Speech: I ask you to join me, to join together,
to work together, and to FIGHT together

because united we will not fail,
we can not fail
nobody
absolutely nobody
can beat us

These seem like glimpses of the president's true style.

There were certainly a few speech errors that might be indications of exhaustion. Thus "true toll" in the prepared text came out as something more like "too troll":

The true toll of ISIS, Al Qaeda, Hezbollah, Hamas, and so many others, must be counted not only in the number of dead. 

The [tu trol] of ISIS,
if you look at what's happening,
Al Qaeda, Hezbollah, Hamas, and so many others,
must be counted not only in the number of dead.

"Leaving" in the text became "living" in the speech, and with some improvised material to rescue the slip:

The surge of migrants and refugees leaving the Middle East depletes the human capital needed to build stable societies and economies.

The surge of migrants and refugees living
and just living so poorly
that they're forced to leave
the Middle East
depletes the human capital needed to build stable societies
and economies.

And an extra syllable slipped into "ethnicity":

We must practice tolerance and respect for each other once again—and make this region a place where every man and woman, no matter their faith or ethnicity, can enjoy a life of dignity and hope.

We must practice tolerance and respect for each other once again
and make this region a place
where every man and woman, no matter their faith
or ethnicitity,
can enjoy a life of dignity
and hope.

The outcome of "ethnicity" alone:

I'm prone to similar speech errors on certain words or phrases, though I don't have the impression that fatigue makes this type of error more likely.



11 Comments

  1. Coby Lubliner said,

    May 22, 2017 @ 8:34 am

    I am curious about the "Druz- Jews." Did Trump (or the speechwriter) mean Druze?

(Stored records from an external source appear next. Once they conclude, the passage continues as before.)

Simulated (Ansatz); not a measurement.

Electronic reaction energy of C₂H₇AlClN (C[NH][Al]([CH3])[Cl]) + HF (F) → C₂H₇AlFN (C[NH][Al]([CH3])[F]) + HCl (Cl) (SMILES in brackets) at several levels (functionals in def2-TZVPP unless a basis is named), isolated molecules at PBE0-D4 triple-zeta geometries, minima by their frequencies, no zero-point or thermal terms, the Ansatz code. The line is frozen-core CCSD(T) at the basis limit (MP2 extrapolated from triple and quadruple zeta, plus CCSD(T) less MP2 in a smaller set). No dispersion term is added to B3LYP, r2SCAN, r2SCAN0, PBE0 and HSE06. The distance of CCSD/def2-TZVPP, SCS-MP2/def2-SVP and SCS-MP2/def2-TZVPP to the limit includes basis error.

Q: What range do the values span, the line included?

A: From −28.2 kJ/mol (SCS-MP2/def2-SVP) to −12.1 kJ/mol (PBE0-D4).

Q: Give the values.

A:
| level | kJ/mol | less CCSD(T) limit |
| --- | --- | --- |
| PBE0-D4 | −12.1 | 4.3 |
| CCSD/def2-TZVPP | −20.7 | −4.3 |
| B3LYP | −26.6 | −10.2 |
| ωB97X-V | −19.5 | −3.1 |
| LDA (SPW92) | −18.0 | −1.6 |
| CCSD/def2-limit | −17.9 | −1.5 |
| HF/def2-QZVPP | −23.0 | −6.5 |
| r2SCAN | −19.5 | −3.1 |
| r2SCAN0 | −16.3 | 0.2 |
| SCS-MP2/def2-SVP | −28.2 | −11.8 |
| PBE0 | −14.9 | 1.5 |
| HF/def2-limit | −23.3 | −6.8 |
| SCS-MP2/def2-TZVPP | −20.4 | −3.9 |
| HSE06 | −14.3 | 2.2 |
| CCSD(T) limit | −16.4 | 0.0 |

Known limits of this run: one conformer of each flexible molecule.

    [(myl) I doubt it — I probably shouldn't have evoked that association in spelling out the speech error, which might (for example) be an anticipation of the onset cluster in "Christians":


    ]

  2. J.W. Brewer said,

    May 22, 2017 @ 9:30 am

    He uses "Islamicist" as a noun rather than an adjective, but that made me curious as to where "Islamicist" as an adjective would fall in relation to the supposed semantic nuance between "Islamic" and "Islamist." Is there a literature about the semantics of piling up multiple-and-arguably-redundant suffixes in English morphology? I am reminded via free-association of a conversation many decades ago about the proposition that "Communistic" and "Bolshevistic" sounded more definitively pejorative, whereas "Communist" and "Bolshevist" could in a given context be merely neutral/descriptive. It seemed to us at the time (although we were undergraduates and perhaps not quite unintoxicated enough for our native-speaker intuitions to ground good descriptive linguistics scholarship) that "Communistical" or "Bolshevistical" would be even more pejorative, except for the potential risk of sounding self-parodic.

  3. BZ said,

    May 22, 2017 @ 12:21 pm

    I find both these forms strange. There is an irregular (for English) adjectival form for "Islam" which is "Muslim". In any case, -ic does not seem to be a generally productive suffix in this context. Does "Judaistic" or "Christianic" sound correct to anyone? -ist could work, though not for "Islamist" alone, since "Islamism" is of course better known as "Islam", and as I said, "Muslim" would be the adjectival form. For "Radical Islamist" it could perhaps work if "Radical Islamism" became a real term, which, of course, it's not.

  4. J.W. Brewer said,

    May 22, 2017 @ 12:36 pm

    I think "Islamism" is generally intended to be understood, by those who find it a useful term, as conceptually distinct from "Islam" (and more or less inherently a Bad Thing as opposed to Islam which is a Good or at least Tolerable Thing), but there's perhaps a strong temptation to add additional pejorative adjectives like "radical" to Islamism and derived terms like Islamist in order to make the intended conceptual distance from common-or-garden-variety Islam harder to miss.

  5. rosie said,

    May 22, 2017 @ 1:54 pm

    “Islamism” is of course not a synonym of "Islam".
    https://en.wikipedia.org/wiki/Islamism
    http://rationalwiki.org/wiki/Islamism

  6. Adrian said,

    May 22, 2017 @ 1:55 pm

    BZ "if “Radical Islamism” became a real term, which, of course, it’s not"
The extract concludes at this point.